EL CERRITO -- The status of cyclists on busy San Pablo Avenue turned out to be a major focus of a meeting Saturday between residents and planners who are working on plans for the city's transportation future. The thoroughfare needs to accommodate growing numbers of bicyclists and encourage walking, while maintaining adequate parking for businesses and allowing for buses and continued use by cars and trucks, said Melanie Mintz, the city's Environmental Service Division manager.
It became clear that addressing the needs of more forms of transportation in the same amount of space will involve trade-offs.
For example, El Cerrito is considering placing "buffered" bike lanes on San Pablo.
These lanes would be placed between street parking spaces and the sidewalk to separate bike riders from vehicular traffic.
The lanes would reduce accidents from drivers and passengers opening car doors in the paths of bicyclists and from vehicles running into bicyclists.
But, they would create another hazard by requiring passengers emerging from parked cars to cross the bicycle lanes to reach the sidewalk, said Garland Ellis, a resident of nearby Richmond Annex.
Ellis suggested moving bike lanes off San Pablo entirely, encouraging riders to move a block east to Stockton Street or to other side streets when travelling north and south within the city.
El Cerrito resident Rinda Wardle disagreed, saying she was really excited by the buffered lanes concept on San Pablo and that the city should make all of its streets bicycle friendly.
Wardle said she has trained her 6-year-old son and 8-year-old daughter to ride bikes at an early age rather than become dependent on automobiles.
"I'm here to give my positive input about doing without a car," Wardle said.
Residential and commercial development are also a key component of the San Pablo Avenue Specific Plan and other initiatives that aim to make El Cerrito a greener city with a tighter, more focused central core.

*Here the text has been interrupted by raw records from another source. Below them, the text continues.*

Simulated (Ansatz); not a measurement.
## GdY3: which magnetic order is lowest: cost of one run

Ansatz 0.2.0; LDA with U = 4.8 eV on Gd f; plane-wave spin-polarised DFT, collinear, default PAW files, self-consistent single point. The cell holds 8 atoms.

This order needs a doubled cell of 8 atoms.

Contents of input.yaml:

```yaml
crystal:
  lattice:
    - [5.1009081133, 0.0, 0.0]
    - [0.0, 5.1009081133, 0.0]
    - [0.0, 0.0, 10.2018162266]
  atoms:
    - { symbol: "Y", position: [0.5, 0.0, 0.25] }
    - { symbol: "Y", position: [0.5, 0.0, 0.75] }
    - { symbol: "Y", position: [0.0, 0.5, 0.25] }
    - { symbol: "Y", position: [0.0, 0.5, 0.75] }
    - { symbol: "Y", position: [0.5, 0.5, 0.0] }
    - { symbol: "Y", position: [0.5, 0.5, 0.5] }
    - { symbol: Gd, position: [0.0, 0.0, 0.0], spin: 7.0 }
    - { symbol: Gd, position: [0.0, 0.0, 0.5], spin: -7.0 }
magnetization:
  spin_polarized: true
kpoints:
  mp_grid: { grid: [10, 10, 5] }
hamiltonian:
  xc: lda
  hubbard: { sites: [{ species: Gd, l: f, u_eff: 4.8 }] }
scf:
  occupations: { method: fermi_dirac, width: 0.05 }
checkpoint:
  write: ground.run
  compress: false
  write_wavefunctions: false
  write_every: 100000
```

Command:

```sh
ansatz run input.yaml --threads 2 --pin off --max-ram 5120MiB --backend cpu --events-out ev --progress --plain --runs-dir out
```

Breaking up long blocks, requiring variations in facades in terms of setbacks, colors and textures, and respecting existing buildings with the height and mass of new structures will be in guidelines for new construction, said Mukul Malhotra, a Berkeley-based consultant.
The city also wants to cut parking requirements for new residential units from two spaces to one space per unit to help encourage walking and use of public transit, Mintz said.
Planners favor providing tiny "pocket parks" and other smaller areas of open space within a more densely developed community, in keeping with El Cerrito's Urban Greening Plan, Malhotra said.
That goal could be more difficult to reach because most existing open parcels are very small, he said.
"There aren't many contiguous large parcels that we can draw on," Malhotra said.
Nick Arzio, who lives in a second-floor flat on San Pablo Avenue, spoke in favor of higher-density housing, especially if it makes units more affordable.
"I think teachers who work in El Cerrito should be able to afford to live here," he said.
Most participants seemed pleased by the general direction of the city's goals, including Berkeley resident Betsy Morris, who said she thinks El Cerrito is "a lovely city on a humane scale that could be more filled in and more inviting."
But Ellis and fellow Richmond Annex resident Dave Harris went against the flow, saying that although much of the west side of San Pablo Avenue is in Richmond, El Cerrito isn't paying attention to Richmond residents' concerns.
"High density is not compatible with Richmond Annex," Harris said. "Taller buildings, restricted parking for business and bike lanes badly situated for parked cars are bad ideas."
About 50 participants attended at least one of two sessions held at the El Cerrito Community Center.